Tuesday 30 April 2019

Wigglesworth's magnificent Mahler 9

As far as the mind can remember, we have had three previous performances of Mahler's Ninth Symphony at DFP since 1998. Benjamin Zander initially led a heart-wrenching interpretation of this valedictory opus in 2002. In 2011, Claus Peter Flor led a swiftly paced performance which lacked repose, whilst Yoel Gamzou in 2016 did significantly better than Claus Peter Flor.


Mark Wigglesworth's concert of the Ninth had no companion piece like Zander's and Flor's concerts. Often, conductors try to give the audiences more time value for the money by inserting a short companion piece before the Ninth. On this occasion, the superlative quality of the MPO playing and Wigglesworth's vividly characterised interpretation shone through and the shortened time value of the concert was entirely superfluous.


The opening theme in the first Andante comodo movement was taken more languidly than usual in a gorgeously autumnal tone colour, so that when the three massive climaxes appeared later, they felt properly earned. In the slow unfolding and eventual derangement-to-reconciliation of the first movement’s journey, Wigglesworth’s allowance for extreme mood changes might seem unrestrained to some listeners. It felt right, however, the only honest way to reflect the piece’s terrifying revelations of death’s inevitability.


The swiftly paced dance-led second movement, opened with a Ländler with rugged coarseness which embraced its bucolic country roots before transitioning to a wild Scherzo. The third movement, Rondo Burlesque set at a cracking pace was almost carnival-like in its boisterous energies amidst its biting satire.


The final Adagio combined supreme serenity, utmost calm and Zen-like concentration to almost unbearably moving effect. The MPO string sound, alternately whispered and thrillingly saturated, wrung every last drop of emotion from Mahler’s lines, while the solo work from across the orchestra’s sections was superb – guest principal flute Dora Seres' soli deserve a very special mention.

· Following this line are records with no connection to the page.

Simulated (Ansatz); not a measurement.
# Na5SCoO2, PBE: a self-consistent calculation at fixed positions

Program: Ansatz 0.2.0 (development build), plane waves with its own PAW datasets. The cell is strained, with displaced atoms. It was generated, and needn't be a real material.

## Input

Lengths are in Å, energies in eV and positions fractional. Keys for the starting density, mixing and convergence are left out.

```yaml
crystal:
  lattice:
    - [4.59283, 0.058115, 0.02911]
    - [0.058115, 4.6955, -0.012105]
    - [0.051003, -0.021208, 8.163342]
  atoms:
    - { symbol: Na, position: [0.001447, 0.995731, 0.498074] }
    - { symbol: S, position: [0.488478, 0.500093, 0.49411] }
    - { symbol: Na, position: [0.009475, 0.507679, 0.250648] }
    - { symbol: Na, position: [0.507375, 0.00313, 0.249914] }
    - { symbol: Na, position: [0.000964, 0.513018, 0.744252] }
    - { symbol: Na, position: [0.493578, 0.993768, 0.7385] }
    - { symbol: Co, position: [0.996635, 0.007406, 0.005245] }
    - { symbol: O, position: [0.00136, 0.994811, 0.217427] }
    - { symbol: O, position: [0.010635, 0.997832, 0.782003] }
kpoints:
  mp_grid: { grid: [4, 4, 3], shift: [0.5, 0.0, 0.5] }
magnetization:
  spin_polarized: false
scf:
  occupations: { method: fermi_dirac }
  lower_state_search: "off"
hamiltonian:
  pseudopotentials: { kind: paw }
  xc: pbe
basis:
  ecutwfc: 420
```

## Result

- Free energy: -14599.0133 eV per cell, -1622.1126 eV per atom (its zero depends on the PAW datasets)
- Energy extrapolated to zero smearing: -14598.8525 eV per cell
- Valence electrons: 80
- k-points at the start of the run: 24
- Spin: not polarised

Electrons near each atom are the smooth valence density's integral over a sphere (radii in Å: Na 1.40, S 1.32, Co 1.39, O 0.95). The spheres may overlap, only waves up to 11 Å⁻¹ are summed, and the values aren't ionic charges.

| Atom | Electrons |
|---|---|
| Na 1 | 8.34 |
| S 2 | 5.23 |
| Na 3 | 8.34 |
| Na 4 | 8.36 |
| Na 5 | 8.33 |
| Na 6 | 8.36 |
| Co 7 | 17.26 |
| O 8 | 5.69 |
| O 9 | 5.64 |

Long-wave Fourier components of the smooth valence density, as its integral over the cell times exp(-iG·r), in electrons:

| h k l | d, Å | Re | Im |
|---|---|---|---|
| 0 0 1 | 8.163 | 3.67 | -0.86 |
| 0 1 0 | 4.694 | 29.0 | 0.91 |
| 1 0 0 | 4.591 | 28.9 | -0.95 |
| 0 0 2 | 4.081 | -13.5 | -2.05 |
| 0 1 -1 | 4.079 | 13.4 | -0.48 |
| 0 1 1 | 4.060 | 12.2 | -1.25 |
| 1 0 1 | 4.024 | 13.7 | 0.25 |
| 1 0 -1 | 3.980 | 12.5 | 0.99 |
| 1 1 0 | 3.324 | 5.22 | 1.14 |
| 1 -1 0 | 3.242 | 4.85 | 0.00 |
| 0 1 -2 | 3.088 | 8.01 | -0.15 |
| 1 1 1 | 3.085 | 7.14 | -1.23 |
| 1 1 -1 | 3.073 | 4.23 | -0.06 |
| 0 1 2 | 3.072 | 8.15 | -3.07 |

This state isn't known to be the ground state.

After the last great climax of shattering intensity, string playing of such intense beauty, longing and poignancy faded away and a long silence ensued, which Wigglesworth held for as long as possible. Then the tumultuous applause inevitably broke, as the audience sensed that Wigglesworth and the MPO gave us a most magnificent and monumental account of Mahler’s Ninth.

This was the most peerless concert that I have heard the MPO give in the 2019 season, supplanting the impressive Akiko Suwanai and Alexander Briger concert from this February. On this showing, my guest from USA opined that the MPO and Wigglesworth far outshone the regular orchestra she hears, the San Francisco Symphony under Michael Tilson Thomas.